The Miracle of God’s Mercy | The Story of Jonah

Recently, God has lead me to something new. Like with anything He leads us into, it is a mixture of emotions. Excitement, nervousness; a constant yo-yo of doubting my ability and trusting in His. Following Jesus is never boring, I tell you that. 

But, what is this new venture? Well, I have been given the privilege of an opportunity to preach at my church, Sheffield Vineyard (tomorrow by the time this post goes up!). ‘Wait, what? You want me to talk?!’, was my initial reaction. My comfort zone upfront in church is behind a guitar. Leading worship is something I know how to do, or at least it is an area of leadership that I am used to. Preaching? That’s a whole new ball game. Fears that I wouldn’t have anything valuable to say, that I would mess up and do those listening a disservice inevitably crept into my noggin. But fear doesn’t stand a chance when God is in the room. And He reminded me that it wouldn’t be my words coming out of my mouth, but His. So, I decided to say yes and give it a go. 

And God has so abundantly blessed me as I have been preparing. He has spoke to me in such gentle whispers, led me to a place where He has shown me His heart. I have fallen in love afresh with the gospel message and feel full to bursting with joy of His indescribable mercy and grace.  He has been singing over me through this whole process, and I am so excited to deliver the message that He has been planting in my heart.

The series we are doing at church is on the story of Jonah, and I am talking on chapter 2; the section after Jonah has been thrown into the deep depths of the ocean by the sailors and has been given a lifeline from God in the shape of a big fish. It’s a story any Sunday school kid will know well, probably in the form of a Veggietales episode and a bunch of singing asparagus’ (if you know, you know). But this story is actually so much more meaty that that. Jonah’s story is a hard hitting, unquestionable portrayal of God’s extreme love and mercy for His children. That’s what I’ve come to learn as I’ve been preparing, and it’s given me fresh eyes to gaze in awe at my King and what He has done for us.

This post isn’t a transcript of my sermon, because that would be loooooong. But I wanted to briefly highlight a few of the main points God showed to me, to perhaps invite you to read or reread the book and consider how it beautifully depicts God’s mercy. If you wanted to learn more though, feel free to head to Sheffield Vineyard’s website where all the talks will be recorded.

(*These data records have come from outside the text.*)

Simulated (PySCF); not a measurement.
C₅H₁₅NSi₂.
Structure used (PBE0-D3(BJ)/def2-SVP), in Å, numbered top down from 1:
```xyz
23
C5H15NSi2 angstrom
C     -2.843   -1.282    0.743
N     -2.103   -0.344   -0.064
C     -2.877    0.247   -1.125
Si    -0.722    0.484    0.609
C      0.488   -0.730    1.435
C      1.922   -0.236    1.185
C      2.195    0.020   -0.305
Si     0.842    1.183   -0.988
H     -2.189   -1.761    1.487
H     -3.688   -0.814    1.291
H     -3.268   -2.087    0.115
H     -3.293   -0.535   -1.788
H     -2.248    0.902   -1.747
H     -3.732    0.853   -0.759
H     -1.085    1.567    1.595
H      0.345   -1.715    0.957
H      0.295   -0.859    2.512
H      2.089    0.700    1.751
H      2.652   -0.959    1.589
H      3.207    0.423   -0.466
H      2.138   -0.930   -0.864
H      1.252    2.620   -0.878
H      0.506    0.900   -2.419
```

This book is like an onion. On the surface layer, we see a man whose sinful rebellion against God has lead him to death, to a watery grave, but who has been saved through God’s sheer mercy. There is nothing Jonah did to deserve it. He is caged in by the bars of death, completely powerless, with nowhere else to turn but to cry out to his God for help. And because God loves Jonah, despite of his past, present and future sin, he readily and abundantly responds, delivering him back into the realm of the living. 

Peel off a layer, and we see that the story of Jonah is a shadow of the story of Jesus. In Matthew 12 it says ‘For as Jonah was three days and three nights in the belly of a huge fish, so the Son of man will be three days and three nights in the heart of the earth’. Jesus is saying that He is the ultimate Jonah. Because God loves us and wants to protect us from the consequences of our sin, He sent His one and only son, Jesus Christ, to literally become our sin, to be thrown into the waves and to pay the penalty for our sin by dying on a cross. All so that we don’t have to.  Through rising again, He trampled the power of death so that it can no longer have a hold on us. Through his death, we have been released into freedom!

And that freedom starts now. On earth, we will still face suffering. It is the nature of our broken world. But God is an intimate God and He promises to walk through the storms that we face with us. He is by our side, and uses all the situations we face for our good and for His glory. Jonah 2:2 says ‘in my distress I called to the Lord, and He answered me’. God’s heart breaks to see His children in pain and distress. He so readily wants to help us. We don’t have to be perfect. Just like He did with Jonah, God meets us in our mess and imperfection. It’s not a question of worthiness. It’s a question of willingness. Do we accept that God is working for our good? Are we willing to let Him guide us towards this goodness?

There is so much beauty in the story of Jonah that it’s actually devastating that the limelight is often stolen by the cameo appearance of a big fish! Yes, it’s makes a great story. But there’s an even greater story to be told. The story of God’s mercy.